Sheridan Media reporter Pat Blair has done some research on the observance we now call “Memorial Day.” Here’s her story.
No one seems quite sure where the observance started, but by the late 1860s, Americans in various towns and cities were holding springtime tributes to the soldiers who died in the Civil War, decorating their graves with flowers, and reciting prayers.
According to some records, one of the earliest commemorations was organized by a group of freed slaves in Charleston, South Carolina, less than a month after the war’s end in 1865.
Then on May 5, 1868, General John A. Logan, leader of an organization for Northern Civil War veterans, called for a nationwide day of remembrance to be held on May 30, to decorate the graves of those who died fighting in the war. He decreed the date should be called Decoration Day.
On that first Decoration Day, General James Garfield made a speech at Arlington National Cemetery, and 5,000 participants decorated the graves of the 20,000 Union and Confederate soldiers buried there.
In addition, more than 27 states held their own ceremonies, and by 1890, every state of the former Union had adopted Decoration Day as an official holiday.

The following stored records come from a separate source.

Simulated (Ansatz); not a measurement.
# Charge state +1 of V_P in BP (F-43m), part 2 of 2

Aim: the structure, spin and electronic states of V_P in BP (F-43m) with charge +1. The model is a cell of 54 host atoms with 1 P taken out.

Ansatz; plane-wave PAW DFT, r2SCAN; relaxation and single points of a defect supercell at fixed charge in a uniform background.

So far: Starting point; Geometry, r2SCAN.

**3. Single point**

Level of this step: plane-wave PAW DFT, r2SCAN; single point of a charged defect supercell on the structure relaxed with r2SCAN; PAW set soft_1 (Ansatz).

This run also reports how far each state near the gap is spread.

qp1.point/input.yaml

Starting during World War I, the holiday evolved to commemorate those who died in all of the conflicts in which the United States became embroiled, and the use of Memorial Day to designate the holiday reportedly became more common after World War II.
The name “Memorial Day” was officially adopted in the late 1960s, but Memorial Day didn’t become a federal holiday until 1971. The same law that created the holiday also changed the date of the observance from May 30 to the last Monday in May.